As expected, there weren't any resyncs so far with polling (running for more than 22 hours at the moment). I updated my ltq-vectoring branch with a polling patch.
One thing I noticed is that with polling the reported line uptime is even more inaccurate than before. The reported value is now a bit more than half of what it should be. Reading status information (via dsl_cpe_pipe.sh or ubus) is also much slower now.

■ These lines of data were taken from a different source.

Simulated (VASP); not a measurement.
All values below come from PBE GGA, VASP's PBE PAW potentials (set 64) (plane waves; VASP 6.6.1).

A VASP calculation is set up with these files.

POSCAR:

By the way, anyone who wants to do some testing without patching the MEI driver, using log level 2 should be safe but could still provide some useful information (for example, an ACK mismatch error should be logged then). You would just have to write LOG 2 and TRACE 2 to /proc/driver/mei_cpe/config for that, without setting DBG_LOGGER it will just print to the kernel log.
Looking at the changes in newer versions of the MEI driver I couldn't find any relevant changes, so I guess the same issue exists there. It could be that the issue just isn't triggered there in practice, as error reports are handled by the firmware (so there shouldn't be any vectoring-specific interrupts).
The support data from a Fritzbox 7362 SL running firmware 07.12 shows that they are using interrupts. There isn't any [VrxCtrl] kernel thread in the process list, and the kernel log shows this:
[ 27.920000] activating IRQ mode
[ 27.920000] requesting IRQ
[ 27.920000] request_irq
[ 27.920000] usedIrq: 57 | usedIsrHandler: 811adb00 | usedFlags: 0x100 | pUsedDevName: mei_vr9 | pUsedDevId: -2035560832
[ 27.920000] IRQ requested ok
[ 27.920000] MEI_DRV: MEI_IfxRequestIrq(IRQ = 57, .., ), lock = 1
So, I have no idea why this it works on the vendor firmware. In the system log their MEI driver claims to be version 1.4.4, but then there is the question how different it actually is and how much they patched it.
I would guess this issue doesn't exist on devices without SMP, i.e. when the second VPE is used for voice. However, AVM uses their own voice solution, so they probably also use both VPEs.
For me the issue only occurred after I started monitoring stats every second (but I'm not sure if that is actually what triggered it). But it makes sense that the amount of messages that are sent to the device to query data would also change the likelihood of the issue actually being triggered.